Nicole, 29, has known for years that she wanted more out of life than what White Sulphur Springs was offering her. She graduated from Greenbrier East High and returned to school some years later, making the dean’s list in the fall of 2013 at New River Community and Technical College in Dublin, Va. You can see her yearning in a mini-biography she posted online about four years ago:

i am 25 years old i have brown hair and eyes. i am trying to get rid of my baby weight so i hope to be slim soon:) i have a wonderful baby boy and girl they are my life! i am single and dont see that changing anytime soon because my kids are my main focus right now. plus i am getting my education and hope to move me and my kids out of this s—– town!

But small towns are hard to leave, and four years later Nicole was still in White Sulphur Springs. And then came June 23, a rainy Thursday. Everybody in town knew it was going to rain. Everybody knew there was a chance of flash flooding. No big deal. Happens all the time, down in the holler especially. You put on your rubber boots, run from the car to the front door and wait for the rain to stop. Nicole had gone to work early on that Thursday, helping old folks in Greenbrier County with the chores of daily living that they could not do themselves. By mid-afternoon, she was driving home in a hard rain. An unusually hard rain. Still, no big deal. You live in rural West Virginia, you learn how to handle the elements.

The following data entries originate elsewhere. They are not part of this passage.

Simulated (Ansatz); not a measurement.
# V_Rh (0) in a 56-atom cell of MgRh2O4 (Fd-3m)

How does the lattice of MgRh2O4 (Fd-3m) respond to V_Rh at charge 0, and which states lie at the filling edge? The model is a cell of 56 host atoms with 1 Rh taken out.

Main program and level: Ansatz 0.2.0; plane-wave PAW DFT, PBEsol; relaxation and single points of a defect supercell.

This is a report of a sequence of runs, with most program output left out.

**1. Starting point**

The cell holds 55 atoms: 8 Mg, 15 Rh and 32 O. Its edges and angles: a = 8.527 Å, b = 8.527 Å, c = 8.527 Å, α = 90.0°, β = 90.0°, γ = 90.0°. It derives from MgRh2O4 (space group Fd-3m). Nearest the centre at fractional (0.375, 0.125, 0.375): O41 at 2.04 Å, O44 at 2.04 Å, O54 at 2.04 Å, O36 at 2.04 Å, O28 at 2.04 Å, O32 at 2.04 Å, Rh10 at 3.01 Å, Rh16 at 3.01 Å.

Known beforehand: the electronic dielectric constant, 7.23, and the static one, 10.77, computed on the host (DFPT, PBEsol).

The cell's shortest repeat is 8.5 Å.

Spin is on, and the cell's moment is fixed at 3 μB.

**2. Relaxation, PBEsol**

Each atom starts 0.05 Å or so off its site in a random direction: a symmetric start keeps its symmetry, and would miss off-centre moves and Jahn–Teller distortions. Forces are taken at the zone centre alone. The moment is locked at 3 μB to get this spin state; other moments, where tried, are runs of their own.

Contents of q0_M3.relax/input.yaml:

Josh Pope, the superintendent at the Greenbrier’s Old White course, had a busy day planned for that Thursday. There was some limited play scheduled for the morning but the main thing on his mind was the upcoming event, The Greenbrier Classic, the PGA Tour stop that would be starting in exactly two weeks. Monday, July 4, was prominently on his calendar as the first day for practice. He’s a scholarly and serious young man, a Georgia graduate whose times in Athens overlapped with Bubba Watson. The Tour star, too, was, in a manner of speaking, a Greenbrier employee. Watson represents the club and lives there in a rustic splendor for much of the summer, with his wife, Angie, and their two children. Lee Trevino does too. Josh got a kick one day when Trevino called out to him something like, “Let me know if I can help with the watering—that’s how I got my start.” The Greenbrier Classic came out of a dream for Josh. “A chance to showcase all our hard work,” he’ll tell you. He’s a bachelor—married, you could almost say, to his work. For years, he had a bulldog, a statement of his devotion to his alma mater. You’d be hard-pressed to find a course superintendent who is not a dog person, but Josh was still mourning the passing of Divot.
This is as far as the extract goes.